Agencies need to ponder Web's long-term role

This is not an easy question. Just identifying all the legal requirements is a significant challenge. The need isn't in dispute. Several long-standing laws, including the Paperwork Reduction Act and the Freedom of Information Act, call for proactive dissemination of federal information. Printing laws direct agencies to make information products available to federal depository libraries. The Federal Records Act imposes requirements for preservation of agency records. Agency-specific laws regulate other aspects of dissemination.

This is not an easy question. Just identifying all the legal requirements is a
significant challenge.


The need isn’t in dispute. Several long-standing laws, including the Paperwork
Reduction Act and the Freedom of Information Act, call for proactive dissemination of
federal information. Printing laws direct agencies to make information products available
to federal depository libraries. The Federal Records Act imposes requirements for
preservation of agency records. Agency-specific laws regulate other aspects of
dissemination.


It doesn’t help that many current information policy laws were enacted well before
the emergence of the Internet and are now out of date.

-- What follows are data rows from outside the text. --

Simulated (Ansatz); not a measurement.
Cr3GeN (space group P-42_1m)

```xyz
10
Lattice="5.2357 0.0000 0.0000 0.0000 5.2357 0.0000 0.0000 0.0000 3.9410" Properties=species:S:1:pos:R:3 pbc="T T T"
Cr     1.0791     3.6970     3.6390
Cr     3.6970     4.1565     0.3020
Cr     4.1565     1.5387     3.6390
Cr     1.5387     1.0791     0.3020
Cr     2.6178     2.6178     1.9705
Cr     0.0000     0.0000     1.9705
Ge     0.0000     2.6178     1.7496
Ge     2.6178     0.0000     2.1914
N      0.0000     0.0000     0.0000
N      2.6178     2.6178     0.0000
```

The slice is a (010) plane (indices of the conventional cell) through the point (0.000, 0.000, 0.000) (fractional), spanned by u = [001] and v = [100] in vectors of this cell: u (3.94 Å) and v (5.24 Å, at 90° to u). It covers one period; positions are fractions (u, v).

Throwing up a Web page isn’t difficult to do today. Keeping a Web page current and
useful over the long haul, however, takes commitment and resources. Meeting the legal and
policy requirements honestly at the same time is trickier still.


Questions arise: Is a Web page a federal record? Is there a time requirement to
maintain online access to all Web pages and documents? Can an agency dispose of Web
documents? If so, when?


Many federal webmasters operate without considering these questions. Agency Web sites
have proliferated with scant central control, legal consultation or long-range planning.
Still, the rapid adoption by agencies of the Internet as a site for public access has been
a positive development.


Unfortunately, we are coming to the end of the let-a-thousand-flowers-bloom period for
federal Internet services. It’s time to impose order, discipline and permanence on
federal Internet activities.


One way to administer the wide responsibilities of a Web site is through an outside
contractor. The State Department, for example, uses the federal depository library of the
University of Illinois at Chicago. The university handles technical support, access,
security and backup.


Note that the university is also responsible for ensuring permanent storage and
accessibility to electronic State records. When a State document is removed from its
current Web page, the university deposits it in an electronic research collection that is
accessible to the public. Long-term storage and accessibility are assured.


The use of outside contractors—particularly libraries—is an attractive way to
handle federal Web record preservation and access. After all, preserving materials for
permanent use is a core function of libraries. For most agencies, a library somewhere may
already specialize in the subject area of the agency and might welcome the opportunity. If
that library has the requisite computer skills and capabilities, then
everyone—library, agency and public—will benefit.


Still, the contractor model doesn’t answer all the legal questions. Moreover, not
every agency will find a cooperating library that has a computer environment equal to the
one at the University of Illinois library. But it is worth considering.


Somewhat curiously, the Government Printing Office is also a party to the agreement
between State and the university.


GPO oversees the depository library program but appears not to have any substantive
function there. The agreement states that GPO “has final responsibility for and
custody over all federal government information products held or made accessible by”
depository libraries.


If I knew what this meant, I might be more critical. It sounds a bit like former White
House chief of staff Alexander Haig’s famous, “I am in charge” statement.
But whether GPO really has a significant role to play here, its heart is in the right
place. GPO is trying to help. I wish the National Archives and Records Administration were
as involved in finding ways to preserve public access to federal Web records.


It will take a lot of heavy lifting by agencies, NARA, GPO, the Office of Management
and Budget and maybe Congress before the government finds stable, permanent methods of
meeting information dissemination and preservation requirements for the Web.


We need to harness the creativity that created the federal Web pages to solve the
long-term problems of preservation and access. We must learn to organize the Internet
garden for its full lifecycle. 


Robert Gellman, former chief counsel to the House Government Operations
Subcommittee on Information, Justice, Transportation and Agriculture, is a Washington
privacy and information policy consultant. His e-mail address is rgellman@cais.com.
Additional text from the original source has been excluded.